The race was won by Verstappen, his second win of the series, with Ferrari finishing in second and third. Vettel took the silver medal, while Kimi Raikkonen ended his race in third position. Daniel Ricciardo, who was on pole position, retired on lap 61, which was his eighth retirement of the season. Let’s hope for plenty more thrills and spills at the Autodromo Hermanos Rodriguez circuit.
|1||Max Verstappen||Red Bull||2||25|
|10||Pierre Gasly||Toro Rosso||20||1|
Analysis: Can Mercedes Stop Ferrari in Mexico?
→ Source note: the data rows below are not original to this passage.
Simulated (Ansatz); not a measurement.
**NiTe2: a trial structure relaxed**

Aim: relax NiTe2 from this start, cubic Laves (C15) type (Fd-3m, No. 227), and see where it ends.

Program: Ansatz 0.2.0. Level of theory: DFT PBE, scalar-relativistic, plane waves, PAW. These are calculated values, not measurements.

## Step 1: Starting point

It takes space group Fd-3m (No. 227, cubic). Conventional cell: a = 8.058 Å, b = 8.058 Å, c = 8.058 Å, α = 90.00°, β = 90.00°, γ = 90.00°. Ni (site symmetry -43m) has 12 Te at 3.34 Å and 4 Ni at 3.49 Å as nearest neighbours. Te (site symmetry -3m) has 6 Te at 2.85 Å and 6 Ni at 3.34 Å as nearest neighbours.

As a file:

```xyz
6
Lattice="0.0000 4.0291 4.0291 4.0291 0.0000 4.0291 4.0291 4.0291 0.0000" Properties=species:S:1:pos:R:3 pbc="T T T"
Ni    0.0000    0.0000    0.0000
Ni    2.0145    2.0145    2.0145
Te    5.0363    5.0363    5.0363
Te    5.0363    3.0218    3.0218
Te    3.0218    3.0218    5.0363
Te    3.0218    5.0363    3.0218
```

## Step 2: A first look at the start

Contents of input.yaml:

Since the halfway stage of this season’s Grand Prix series, Ferrari have been the team to watch. Leclerc picked up his first ever F1 race win at the Belgian Grand Prix, which he followed up with a famous win for Ferrari in Italy. Ferrari then made it a hat-trick of successes, as Vettel won in Singapore.
However, Mercedes have halted Ferrari’s momentum in the last two races, with Hamilton winning in Russia and Bottas taking 25 points in the last Grand Prix at the Suzuka Circuit in Japan a fortnight ago. You can get Ferrari at 5/6 to be the winning team on Sunday, while Mercedes are available at 7/4.
Leclerc to Claim Third Race Win
Ferrari team principal Mattia Binotto expects his team to have a good race in Mexico after two average contests. Ferrari will fancy their chances on the long straights of Autodromo Hermanos Rodriguez track, and Leclerc and Vettel could be battling it out for first place in Mexico City.
As we mentioned, Leclerc heads to Mexico as the 7/4 favourite, with Vettel slightly behind at 10/3. Leclerc has really come into his own in the red of Ferrari since the halfway break, and the Monaco man will be eyeing up a third Grand Prix of the season on Sunday. Our money is going on the 22-year-old.
Can Lewis Get the Job Done?
Hamilton may not win the race in Mexico City, but the British driver will no doubt take another giant leap towards the title. If the 34-year-old beats Bottas by 14 points on Sunday, Hamilton will claim his sixth world crown. However, Bottas, who is priced at 17/2 to win Sunday’s race, will want to make the last three Grands Prix of the season interesting, so Hamilton’s wait could go on.
Leclerc v Vettel
Leclerc and Vettel have been involved in their own personal scrap in recent months. Vettel, a five-time world champion, had to sit back and watch Leclerc dominate in Belgium and Italy, but the German struck back with an impressive victory in Singapore. Whether Leclerc or Vettel can reign supreme in Mexico remains to be seen, but Ferrari are odds-on to win this Grand Prix, and their car should get the better of Mercedes this weekend.
About the Mexican Grand Prix
As one of the more colourful races on the Formula 1 set up, the Mexican Grand Prix is one that comes with a carnival atmosphere and offers a unique look at one of the more demanding tracks in rotation.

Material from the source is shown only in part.